Book Review: Before I Go To Sleep

Before I Go to Sleep

Before I Go to Sleep by S.J. Watson

My rating: 4 of 5 stars

Genre: Mystery

This engaging novel takes us into the life of Christine, a woman whose memories are erased every night when she goes to sleep. She is told that her inability to keep memories for more than 24 hours is due to a car accident that happened 21 years ago. She wakes up every day feeling as if she is inside someone else’s body and in bed with a stranger. It’s a chilling scenario, made more so by the fact that she’s an ordinary housewife.

What struck me most about this novel is that it provides intriguing perspective on personal identity. How do we know who we are if we exist only in today, with no reference to who we’ve been in the past or who we might become in the future. How much does having something to look forward to tommorrow or next year, impact our happiness. How do you find purpose? The novel presents these ideas for consideration but never dwells on them or allows them to slow the narrative.

The novel is driven forward by the mystery that shrouds Christine’s life. As the story evolves, we begin to question everything she thinks that she knows. Is Ben the loving husband she thinks that he is or does he have motivation to deceive her? Is he hiding something from her, or is he truly a devoted husband who feeds her a ‘softer’ version of her past in order to make her days more comfortable? How do you trust someone who is a stranger to you every morning when you wake up?
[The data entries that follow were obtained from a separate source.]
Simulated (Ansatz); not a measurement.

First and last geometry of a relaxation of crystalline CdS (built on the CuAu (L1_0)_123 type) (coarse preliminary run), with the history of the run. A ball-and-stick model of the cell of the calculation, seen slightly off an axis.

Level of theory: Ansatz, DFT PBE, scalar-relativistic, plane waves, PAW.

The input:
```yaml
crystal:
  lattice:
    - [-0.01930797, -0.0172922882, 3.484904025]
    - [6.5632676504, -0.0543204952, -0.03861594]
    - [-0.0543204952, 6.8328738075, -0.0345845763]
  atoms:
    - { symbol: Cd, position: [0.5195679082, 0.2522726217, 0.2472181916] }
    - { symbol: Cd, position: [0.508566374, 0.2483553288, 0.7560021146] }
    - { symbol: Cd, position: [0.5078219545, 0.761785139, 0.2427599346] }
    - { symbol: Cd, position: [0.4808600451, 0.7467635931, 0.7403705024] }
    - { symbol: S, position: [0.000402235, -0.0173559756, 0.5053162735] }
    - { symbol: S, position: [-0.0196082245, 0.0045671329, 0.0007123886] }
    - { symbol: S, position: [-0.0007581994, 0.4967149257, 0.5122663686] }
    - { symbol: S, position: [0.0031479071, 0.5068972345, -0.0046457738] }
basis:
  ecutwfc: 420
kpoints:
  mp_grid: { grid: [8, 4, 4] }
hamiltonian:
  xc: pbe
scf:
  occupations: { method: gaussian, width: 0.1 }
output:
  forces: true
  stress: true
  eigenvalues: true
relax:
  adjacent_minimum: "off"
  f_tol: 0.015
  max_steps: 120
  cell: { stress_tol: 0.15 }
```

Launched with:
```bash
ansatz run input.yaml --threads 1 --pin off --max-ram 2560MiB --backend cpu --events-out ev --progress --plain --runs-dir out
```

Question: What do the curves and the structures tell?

This is a very approachable book with a clean style. The author doesn’t try to impress you by over-writing it. Instead, he gets out of the way and lets the story shine. There is nothing predictable about the story line–you’ll be kept guessing until the very end.

The best compliment that I can give is that the narrative was so compelling that I could not put it down until I finished it. That’s a rare experience for me.